Dreams from My Father
by Barack Obama
In the past few months (leading up to the 2012 election) we have been inundated with information, both positive and negative, about American President Barack Obama. The media has extensively covered everything from his plans to improve the economy to his international affairs policies. With the attention on the future of the United States for the next four years in the hands of Obama, it is interesting to look at his past to see how he became the man that has defied the odds.
Barack Obama has broken many racial barriers in his
lifetime. When attending Harvard Law School in Cambridge, Massachusetts,
Obama was elected as the first African-American president of the Harvard Law
Review. He was approached to write a memoir after this significant
accomplishment. After graduating, he led one of the most successful voter
registration drives in state history. He worked as a civil rights lawyer and a
professor of constitutional law at the University of Chicago. Obama was elected
to Illinois State Senate in 1996 and the U.S. Senate in 2004. On 20 January
2009, Barack Obama was sworn in as the first African-American president in
history. Last week Obama was re-elected for a second term as the President of
the United States.
Dreams from My Father: A Story of
Race and Inheritance was written nine years before his
presidency, and re-released in 2004. He tells of his life as a child of an
interracial union and the obstacles that he had to overcome. He begins his
memoir in New York when he hears that his father had been killed in a car
collision. Although Obama never really knew his father, he listened to the
stories of the mysterious man that were told by his mother and grandparents.

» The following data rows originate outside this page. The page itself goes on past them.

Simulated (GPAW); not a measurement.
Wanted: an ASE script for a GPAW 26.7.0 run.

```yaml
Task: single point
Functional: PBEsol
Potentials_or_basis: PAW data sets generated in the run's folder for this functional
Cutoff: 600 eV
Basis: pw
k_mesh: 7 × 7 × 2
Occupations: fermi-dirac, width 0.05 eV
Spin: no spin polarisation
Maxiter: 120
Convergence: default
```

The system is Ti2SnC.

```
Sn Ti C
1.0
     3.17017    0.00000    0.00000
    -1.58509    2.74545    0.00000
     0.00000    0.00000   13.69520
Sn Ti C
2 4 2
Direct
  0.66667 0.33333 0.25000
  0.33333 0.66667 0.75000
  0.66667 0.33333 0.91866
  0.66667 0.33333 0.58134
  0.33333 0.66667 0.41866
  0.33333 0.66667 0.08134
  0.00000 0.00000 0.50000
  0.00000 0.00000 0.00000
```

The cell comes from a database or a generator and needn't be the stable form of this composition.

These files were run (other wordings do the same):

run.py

The news of his father’s death provokes a curiosity in the young man and sets
on a journey to learn more about his African heritage.
Obama
travels to Kenya to learn more about his father and his own heritage. He learns
difficult information about his father and also sees the reality of dearth and
tribal conflict that plague the impoverished nation. During his visit, Obama is
inspired by the spirit of strength and hope of the Kenyan people despite the
struggles that they face. While working as a community organizer in Chicago
during a time of political and racial conflict, Barack Obama integrates into
his work his newly acquired appreciation for community spirit and forgiveness,
as well as the possibility of faith in the midst of adversity.
Barack
Obama’s book Dreams from my Father is
an inspiring story about the search for self-identity as well as racial
relations in the United States. It gives a poetic, cynical yet captivating
account of his search to find meaning in his life as a black American.